C9-Audio-Based-Interaction-Recognition

Challenge

To participate and submit to this challenge, register at the EPIC-SOUNDS Audio-Based Interaction Recognition Codalab Challenge. The labelled train/val annoations, along with the recognition test set timestamps are available on the EPIC-Sounds annotations repo. The baseline models can also be found here, where the inference script src/tools/test_net.py can be used as a template to correctly format models scores for the create_submission.py and evaluate.py scripts.

This repo is a modified version of the existing Action Recognition Challenge.

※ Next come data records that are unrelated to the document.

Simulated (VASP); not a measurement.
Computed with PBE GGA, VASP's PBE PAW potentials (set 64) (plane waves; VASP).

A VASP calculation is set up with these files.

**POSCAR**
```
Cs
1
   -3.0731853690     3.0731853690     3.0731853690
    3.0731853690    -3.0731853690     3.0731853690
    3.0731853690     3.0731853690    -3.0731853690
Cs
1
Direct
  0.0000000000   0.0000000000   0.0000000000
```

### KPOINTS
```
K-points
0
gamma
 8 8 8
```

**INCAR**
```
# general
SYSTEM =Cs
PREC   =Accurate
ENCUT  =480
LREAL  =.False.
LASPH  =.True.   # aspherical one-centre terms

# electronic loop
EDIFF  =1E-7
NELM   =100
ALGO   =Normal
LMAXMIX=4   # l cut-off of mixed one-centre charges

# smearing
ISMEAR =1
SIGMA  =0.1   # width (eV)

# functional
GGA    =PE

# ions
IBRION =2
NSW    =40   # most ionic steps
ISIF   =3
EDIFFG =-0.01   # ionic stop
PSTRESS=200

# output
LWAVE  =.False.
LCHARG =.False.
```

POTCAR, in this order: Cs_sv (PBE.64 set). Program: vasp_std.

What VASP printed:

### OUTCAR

NOTE: For this version of the challenge (version "0.1"), the class "background" (class_id=13) has been redacted from the test set. The argument --redact_background is supported in evaluate.py to remove background labels from your validation set evaluation.

Result data formats

We support two formats for model results.

  • List format:
[
    {
        'interaction_output': Iterable of float, shape [44],
        'annotation_id': str, e.g. 'P01_101_1'
    }, ... # repeated for all segments in the val/test set.
]
  • Dict format:

{
    'interaction_output': np.ndarray of float32, shape [N, 44],
    'annotation_id': np.ndarray of str, shape [N,]
}

Either of these formats can saved via torch.save with .pt or .pyth suffix or with pickle.dump with a .pkl suffix.

Note that either of these layouts can be stored in a .pkl/.pt file--the dict format doesn't necessarily have to be in a .pkl.

Evaluating model results

We provide an evaluation script to compute the metrics we report in the paper on the validation set. You will also need to clone the annotations repo.